|
AirDat's superior weather information solutions are made possible by its
patented TAMDAR sensor. The airborne sensor is the heart of an integrated system
that includes a real-time global satellite communication network and ground-based
QA, processing and distribution computers.
Atmospheric models used by others are driven by the same public domain data
set, and they are limited by the resolution and timing of this data. Weather
balloon observations are the most important source of atmospheric data for model
assimilation, and these are obtained from 69 locations in the continental US.
Balloons are launched twice a day, and the data is at least two hours old by the
time it is available; models cannot be updated until the new data is released.
In contrast, the observations from AirDat's sensor network are a continuous
stream, available for assimilation in less than a minute from the time of
observation. Aircraft take off and land throughout the day, so
soundings are not limited to twice daily. In addition to temporal gaps, there
are also large geographic gaps between weather balloon launch sites. AirDat fills
these geographic gaps with enroute observations and soundings from regional
airports where weather balloons are not launched.

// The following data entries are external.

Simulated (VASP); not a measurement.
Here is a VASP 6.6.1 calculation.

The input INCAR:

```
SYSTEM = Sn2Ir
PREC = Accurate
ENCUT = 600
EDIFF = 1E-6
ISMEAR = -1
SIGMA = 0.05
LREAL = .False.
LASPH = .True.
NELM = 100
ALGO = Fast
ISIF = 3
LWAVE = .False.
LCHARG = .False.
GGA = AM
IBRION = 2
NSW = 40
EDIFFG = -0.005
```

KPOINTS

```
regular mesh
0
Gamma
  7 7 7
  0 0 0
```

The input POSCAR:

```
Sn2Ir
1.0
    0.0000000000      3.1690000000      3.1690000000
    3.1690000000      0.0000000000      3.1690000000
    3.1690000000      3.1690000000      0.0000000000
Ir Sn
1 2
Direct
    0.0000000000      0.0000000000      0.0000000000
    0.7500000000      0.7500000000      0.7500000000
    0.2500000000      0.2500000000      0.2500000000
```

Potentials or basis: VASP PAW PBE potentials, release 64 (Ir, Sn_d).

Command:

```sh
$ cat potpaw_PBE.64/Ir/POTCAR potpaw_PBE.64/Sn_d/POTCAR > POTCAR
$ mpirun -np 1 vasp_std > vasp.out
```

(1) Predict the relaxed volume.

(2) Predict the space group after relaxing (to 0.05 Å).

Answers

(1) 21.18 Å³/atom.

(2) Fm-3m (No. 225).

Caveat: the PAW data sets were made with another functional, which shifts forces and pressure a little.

For its modeling, AirDat starts with the same public domain data set as the
others, then adds its unique TAMDAR data, ingested with high-resolution modeling
techniques on computers optimized for the real time TAMDAR data
stream. AirDat can schedule its model runs to capitalize on market timing
opportunities or serve business needs without waiting for government data to be
released, because the TAMDAR data stream is continuous, and the temporal and
spatial resolution of the observations is much greater than the government's
weather balloon soundings. Better atmospheric knowledge yields better forecasts.
AirDat's engineers, software developers and atmospheric scientists have created
sophisticated management tools and analysis and display applications to maximize
the benefit and usability of the proprietary TAMDAR data set. The result is
weather information solutions that are demonstrably more accurate than those
from government or other private sources - because they are driven by
better atmospheric data that is unique to AirDat.